Chapter 7 Data Integration

7.1 Sample splitter to count insects

Sample Splitter

Some of the designs that I first set up with some of the first things, but the Forest Service used — reverse sequential sampling to drop things out, but in a reverse — see the guy that was eventually, what was the guy, the other fellow that was the heavy hitter for the Forest Service? He eventually came on the department later on. I can’t think of his name.

*Who was at the Forest Service?

Yeah.

*Bill Bedard, CJ?

No.

*Fields Cobb? Carl Huffaker?

He ended up being the head of the department there for a while.

*Bill Waters?

Yeah, Bill Waters, yeah. So Bill Waters back in — was some of the first cuts out of putting a sequential sampling, see if you could reduce the amount of labor put into the sampling aspect actually, interestingly enough. So he was more than interested in reverse sequential sampling — at the time and then with the layout that was symmetric, that maybe analysis of the experiment ever so much easier.

14.1

I’m really curious about what you dug up in terms of bits and pieces of the work that was going on in the modeling effort, especially for Dave Wood and the group.

*Well, I haven’t been able to get too much. What I got, I got the sample splitter stuff so I’ve got all the papers related to the sample splitter, including a copy of Ken Lindahl’s thesis.

Let me ask a question at this point. Does the sample splitter include the stuff – statistics, and I also as I remember ran some tests on them to make sure that the sample splitter was working correctly, and even though the tests were not significant with the normal distribution test, they were with the – statistic. And this was something that happened a number of other times when we looked at fields called the data for a whole bunch of things, especially –. So is that data available, and is that what you found?

*Yeah, I’ve got all that data. It’s all on sheets so it’s all on paper.

Were the plots, did they still have the plots?

*Yes.

Wonderful.

*Yeah, so I’ve got all the plots and I’ve got all of Paul Tilden’s stuff, Fields Cobb, whatever the data analysis. Now there’s a lot of it to sort through. There’s huge, you know, a big format blue binders with the 11 x 17 paper, computer paper. It’s all dusty but I’ve got it. So the data is there and then the work that Ken Lindahl did on the sample and the bias and the sample splitter is all there in his thesis. That’s the main stuff that I’ve been able to pull together. Don Dahlsten allegedly has some other material and Bob Luck is supposed to contact him but I haven’t heard anything directly on that yet. So that’s still in limbo, and that may be where the Bayesian stuff is, in Don Dahlsten’s office.

Yeah, may very well be. Well that’s very encouraging.

*Yeah, Dave Wood sent me about 75 pounds of stuff.

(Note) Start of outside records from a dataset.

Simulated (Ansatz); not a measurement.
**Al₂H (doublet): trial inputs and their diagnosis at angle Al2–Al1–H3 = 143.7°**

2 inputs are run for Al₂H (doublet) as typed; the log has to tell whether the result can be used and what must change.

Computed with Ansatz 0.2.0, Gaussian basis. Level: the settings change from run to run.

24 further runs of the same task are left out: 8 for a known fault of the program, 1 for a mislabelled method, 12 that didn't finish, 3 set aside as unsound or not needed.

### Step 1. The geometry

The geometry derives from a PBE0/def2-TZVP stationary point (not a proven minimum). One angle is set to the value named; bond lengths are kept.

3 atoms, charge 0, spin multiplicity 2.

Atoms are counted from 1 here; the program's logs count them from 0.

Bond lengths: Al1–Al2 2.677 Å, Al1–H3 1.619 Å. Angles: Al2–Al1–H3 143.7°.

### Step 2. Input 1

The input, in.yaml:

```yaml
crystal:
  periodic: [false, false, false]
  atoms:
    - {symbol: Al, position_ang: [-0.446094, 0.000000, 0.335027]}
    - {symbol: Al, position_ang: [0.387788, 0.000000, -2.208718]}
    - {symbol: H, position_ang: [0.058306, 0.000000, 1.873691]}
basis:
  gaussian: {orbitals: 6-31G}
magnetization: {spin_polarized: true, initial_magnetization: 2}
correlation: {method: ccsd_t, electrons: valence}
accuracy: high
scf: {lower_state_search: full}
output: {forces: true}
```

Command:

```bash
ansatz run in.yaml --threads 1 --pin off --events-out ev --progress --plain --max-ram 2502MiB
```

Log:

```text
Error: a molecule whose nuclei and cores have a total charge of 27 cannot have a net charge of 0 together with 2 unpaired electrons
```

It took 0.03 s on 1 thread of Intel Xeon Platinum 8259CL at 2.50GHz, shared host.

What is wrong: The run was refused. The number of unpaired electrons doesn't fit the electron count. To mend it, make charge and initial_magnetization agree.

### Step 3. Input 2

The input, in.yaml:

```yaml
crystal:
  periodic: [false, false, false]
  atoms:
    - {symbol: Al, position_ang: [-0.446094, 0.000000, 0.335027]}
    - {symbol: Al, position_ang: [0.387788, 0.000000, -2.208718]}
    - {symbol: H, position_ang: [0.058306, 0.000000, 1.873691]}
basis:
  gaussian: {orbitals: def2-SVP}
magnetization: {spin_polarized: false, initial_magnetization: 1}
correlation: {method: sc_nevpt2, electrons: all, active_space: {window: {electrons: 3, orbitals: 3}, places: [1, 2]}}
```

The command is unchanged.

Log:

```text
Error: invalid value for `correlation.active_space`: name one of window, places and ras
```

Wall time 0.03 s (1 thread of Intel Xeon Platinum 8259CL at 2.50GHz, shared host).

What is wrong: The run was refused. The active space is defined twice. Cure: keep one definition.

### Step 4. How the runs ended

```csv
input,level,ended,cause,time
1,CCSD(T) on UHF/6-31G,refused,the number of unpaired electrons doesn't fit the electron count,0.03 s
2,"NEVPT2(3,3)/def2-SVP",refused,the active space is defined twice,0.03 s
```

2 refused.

Wonderful. So maybe his final statement at the end of that application and the data will be analyzed will finally come true.

*And he would like that, he would like that. So I’ll probably look at the sample splitter stuff this summer. I’ve got it all in one place.

Well then I really have to, two pieces of the, the sample splitter stuff, and part of that it seemed to me I was beginning to do the work that the first estimate said that the math likelihood estimator of the reverse sampling technique was just a simple ratio.

*Right.

But if you went to a traditional type of mean and variance type of estimator, the one – direct, it was a messy expression that I was in the first part of unraveling the plots on the APL work on the plotter. Did that ever show, did that stuff show up?

*Yeah. The plots, well I think that’s there. There are certainly plots that I did that, they’re sort of wavy lines that show that the bias is largest right near to the end. I recognize some plots that I did over 20 years ago.

Wonderful. Then my other question, it seemed that there were some pieces of Ken Lindall’s work that were used finishing up his dissertation. That work, Dave also sent me copies of that, but I had the impression that that piece had gone back to pure – theory with no number type of – relationship. Am I right on that?

*I think you’re right on that. I started to look through Ken’s thesis but it’s real hard to go through it because he’s got titles like Introduction, Methods, Theory. I mean it’s hard to tell what section is what, so I just sort of flipped through it.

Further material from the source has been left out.